Page MenuHomePhabricator

* [x86] Implement smarter instruction lowering for FP_TO_UINT from vXf32 to vXi32 for SSE2 and AVX2 by using the exact semantic of the CVTTPS2SI instruction.
Needs ReviewPublic

Authored by TomHender on Oct 19 2020, 6:36 AM.



We know that "CVTTPS2SI" returns 0x80000000 for out of range inputs. We can use this to make unsigned conversions from vXf32 to vXi32 more efficient, particularly on targets without blend using the following logic:
small := CVTTPS2SI(x);
fp_to_ui(x) := small | (CVTTPS2SI(x - 2^31) & ARITHMETIC_RIGHT_SHIFT(small, 31))

Even on targets where "PBLENDVPS"/"PBLENDVB" exists, it is often a latency 2, low throughput instruction so this logic is applied there too (in particular for AVX2 also). It furthermore gets rid of one high latency floating point comparison in the previous lowering.

I checked the correctness of this for all possible floats between -1 and 2^32 (both ends excluded).
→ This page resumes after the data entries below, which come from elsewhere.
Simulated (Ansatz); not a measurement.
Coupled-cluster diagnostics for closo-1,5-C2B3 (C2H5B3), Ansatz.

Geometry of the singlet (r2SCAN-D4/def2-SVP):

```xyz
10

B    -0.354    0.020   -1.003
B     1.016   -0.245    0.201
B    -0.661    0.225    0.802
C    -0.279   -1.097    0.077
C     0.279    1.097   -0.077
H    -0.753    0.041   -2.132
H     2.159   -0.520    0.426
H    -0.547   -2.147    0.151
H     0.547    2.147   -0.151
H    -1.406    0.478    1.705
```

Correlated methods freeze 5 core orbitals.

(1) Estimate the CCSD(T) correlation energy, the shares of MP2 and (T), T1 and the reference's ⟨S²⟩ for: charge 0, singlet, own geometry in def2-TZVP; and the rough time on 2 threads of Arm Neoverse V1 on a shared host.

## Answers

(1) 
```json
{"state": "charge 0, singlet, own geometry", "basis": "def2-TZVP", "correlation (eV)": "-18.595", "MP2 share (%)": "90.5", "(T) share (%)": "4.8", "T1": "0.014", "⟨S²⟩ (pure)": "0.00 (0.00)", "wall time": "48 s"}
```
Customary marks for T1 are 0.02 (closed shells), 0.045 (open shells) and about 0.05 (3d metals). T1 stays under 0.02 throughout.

I have adjusted some cost model values for this but I am not sure if I have done that right. The given costs don't look very consistent to me. For example a conversion from 8 floats to 8 uint8/int8 gives me a cost of 7 although fewer instructions are generated and latencywise the dependency chain is way shorter. v4i32 to v4f64 is even more extreme with a cost of 16 although the generated code is nice and simple. I have set the new cost for the conversion of this patch to 8 based on what was set previously and based on the latency of the longest dependency chain (The explanation on top of the file says it should be that). Additionally type legalization isn't done before looking up the cost tables so I had to add multiple entries for different vector widths which seems redundant.

Diff Detail

Event Timeline

TomHender created this revision.Oct 19 2020, 6:36 AM
TomHender requested review of this revision.Oct 19 2020, 6:36 AM
TomHender retitled this revision from * [x86] Implement smarter instruction lowering for FP_TO_UINT for vXf32 to vXi32 from SSE2 and AVX2 by using the exact semantic of the CVTTPS2SI instruction. to * [x86] Implement smarter instruction lowering for FP_TO_UINT from vXf32 to vXi32 for SSE2 and AVX2 by using the exact semantic of the CVTTPS2SI instruction..Oct 19 2020, 6:39 AM

For the costs - ideally you need to run the code snippet through llvm-mca (you can do this in godbolt) for various cpus of that level (e.g. avx1 -> sandybridge/btver2/bdver2, avx2 -> znver2/haswell etc.) and use the worst case throughput cost of those runs. For older targets (sse2...) we're more limited on testable cpu targets, I tend to just use slm's costs as they tend to match weak pre-avx cpus).


Avoid operator order warnings:

if ((VT == MVT::v4i32 && SrcVT == MVT::v4f32) || 
    (VT == MVT::v8i32 && SrcVT == MVT::v8f32))

clang format this block

TomHender updated this revision to Diff 299048.Oct 19 2020, 7:45 AM
TomHender edited the summary of this revision. (Show Details)

@RKSimon Thank you for your very speedy response.

Should I change the other costs that seem wrong to me? Git blame suggests that they are from 2014 and I think they are just way outdated.

TomHender marked 2 inline comments as done.Oct 19 2020, 7:45 AM

@RKSimon I ran it through llvm-mca now. It gives me a reciprocal throughput of 3.5 for Silvermont and 3 for Haswell for the new instruction sequence.

The problem I see with these values is that they seem incorrect relative to the others. Many values are off by a large factor from what I get when I run them through llvm-mca.
Like { ISD::SINT_TO_FP, MVT::v2f64, MVT::v16i8, 16*10 } for SSE2 for example. I don't understand how anyone came up with an astronomic cost of 160. @RKSimon's method gives a value of 3 for me (Godbolt-Link). Even exploring the generated machine code for ancient LLVM versions or the Agner Fog instruction table for VIA Nano 3000 cannot explain this magnitude.

I must be misunderstanding something still.

Gentle ping.

I am still unsure about the cost model thing. Is it possible to get any information about this? Is the policy to just not worry and ignore the other entries?